As a kid growing up in South Dakota, Becky Hammon had two great passions. One was basketball. When she was a toddler, she learned to dribble. She later played for hours with a Nerf ball and a small hoop nailed to a door, battling her older brother and her father, who played on his knees. When she was older, the games moved to the driveway, where there was a hoop mounted to the deck. Her parents installed floodlights so that games could go into the night. From the age of ten, she took hundreds of shots a day. “Playing basketball for me is like breathing,” she said.

Her other passion was her faith. Every Sunday morning, Sunday evening, and Wednesday night, the family attended services at an evangelical church. When Hammon was seven, the church showed a movie based on the Rapture, called “A Thief in the Night.” She thought of being separated from her family, and she was terrified. Soon after, she went to the front of the church and declared that she had accepted Christ into her heart.

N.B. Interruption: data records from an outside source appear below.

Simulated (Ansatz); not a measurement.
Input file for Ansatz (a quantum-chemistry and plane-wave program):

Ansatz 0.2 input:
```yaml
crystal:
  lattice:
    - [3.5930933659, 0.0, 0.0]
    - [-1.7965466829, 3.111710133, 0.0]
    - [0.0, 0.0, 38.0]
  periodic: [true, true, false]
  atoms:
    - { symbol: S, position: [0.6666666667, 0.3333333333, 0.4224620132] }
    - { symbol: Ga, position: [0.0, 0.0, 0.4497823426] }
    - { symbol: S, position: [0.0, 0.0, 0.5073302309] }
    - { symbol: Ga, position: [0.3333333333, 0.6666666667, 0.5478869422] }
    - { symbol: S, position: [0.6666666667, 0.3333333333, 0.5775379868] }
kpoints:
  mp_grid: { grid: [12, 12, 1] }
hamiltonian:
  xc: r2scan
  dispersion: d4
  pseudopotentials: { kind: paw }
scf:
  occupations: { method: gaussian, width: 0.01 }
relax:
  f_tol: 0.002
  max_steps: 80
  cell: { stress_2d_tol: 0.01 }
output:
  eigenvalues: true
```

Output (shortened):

Becky’s mother was convinced that she would become a minister or a missionary. Becky wanted to play in the N.B.A. Her father had to tell her, gently, that it wouldn’t happen—but she might aim for a college scholarship. Even that seemed unlikely. Hammon was under five feet until around eighth grade, and a growth spurt sputtered out at five feet six. “I’ll never be able to compete athletically,” she remembers realizing, “so I have to learn how to beat people with my mind.”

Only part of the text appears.